The Boy with the Drum (1980)
In the 1980s, Spain had decided to look ahead, contemplating an increasingly clear horizon, one of modernization. It was a time to rediscover Spain, to know firsthand what it was really like, far from the folkloric image that had been fabricated for decades.
Rafael Lobato had extensive experience in this area, backed by more than 20 years working as a travel photographer. A master in the art of reflecting cultural diversity, he traveled with his son Chema to Las Hurdes. It was in the highlands where Lobato found the star of his visual story: a boy, who was barely eleven years old, with a face of having been born before the world was made and then having suffered all its miseries, was playing a drum. His face and his appearance showed everything Lobato was looking for. After overcoming the initial mistrust for being an outsider, his camera’s shutter captured the child in action, as can be seen in the blurred outline of the stick hitting the batter head.
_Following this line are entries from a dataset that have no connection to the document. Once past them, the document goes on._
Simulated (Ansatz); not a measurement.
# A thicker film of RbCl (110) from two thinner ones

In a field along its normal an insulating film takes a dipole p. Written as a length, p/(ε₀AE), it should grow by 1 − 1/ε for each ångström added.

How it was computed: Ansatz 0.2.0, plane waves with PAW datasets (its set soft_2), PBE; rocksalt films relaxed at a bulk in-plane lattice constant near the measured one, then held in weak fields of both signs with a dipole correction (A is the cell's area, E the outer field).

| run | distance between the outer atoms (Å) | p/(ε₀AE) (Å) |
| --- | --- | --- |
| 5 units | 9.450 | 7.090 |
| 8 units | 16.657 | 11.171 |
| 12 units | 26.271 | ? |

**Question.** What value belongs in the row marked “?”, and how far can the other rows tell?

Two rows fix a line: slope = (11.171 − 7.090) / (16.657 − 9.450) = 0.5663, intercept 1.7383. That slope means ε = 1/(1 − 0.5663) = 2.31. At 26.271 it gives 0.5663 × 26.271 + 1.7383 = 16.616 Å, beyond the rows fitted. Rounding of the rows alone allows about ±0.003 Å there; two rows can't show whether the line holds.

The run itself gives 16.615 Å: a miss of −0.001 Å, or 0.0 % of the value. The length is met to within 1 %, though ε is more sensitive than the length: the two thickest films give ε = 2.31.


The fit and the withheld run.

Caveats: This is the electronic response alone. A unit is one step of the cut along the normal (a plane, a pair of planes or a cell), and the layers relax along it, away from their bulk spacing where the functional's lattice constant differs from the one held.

Rafael Sanz Lobato belonged to the generation of post-war photographers who, from the 50s, produced an exceptional documentary body of work, which earned him Spain’s National Photography Award in 2011. His body of work, closely linked to black and white, focused on social documentary, portraiture and still life.
Rafael Sanz Lobato
Sevilla, 1932 — Madrid, 2015
At the age of 22 he got his first camera, a Braun Paxette, and taught himself the secrets of developing and printing. He belonged to the generation of post-war photographers who produced an exceptional documentary output, which earned him Spain’s National Photography Award in 2011. In 1964 he joined the Royal Photographic Society of Madrid, and a year later he founded the group La Colmena together with other photographers.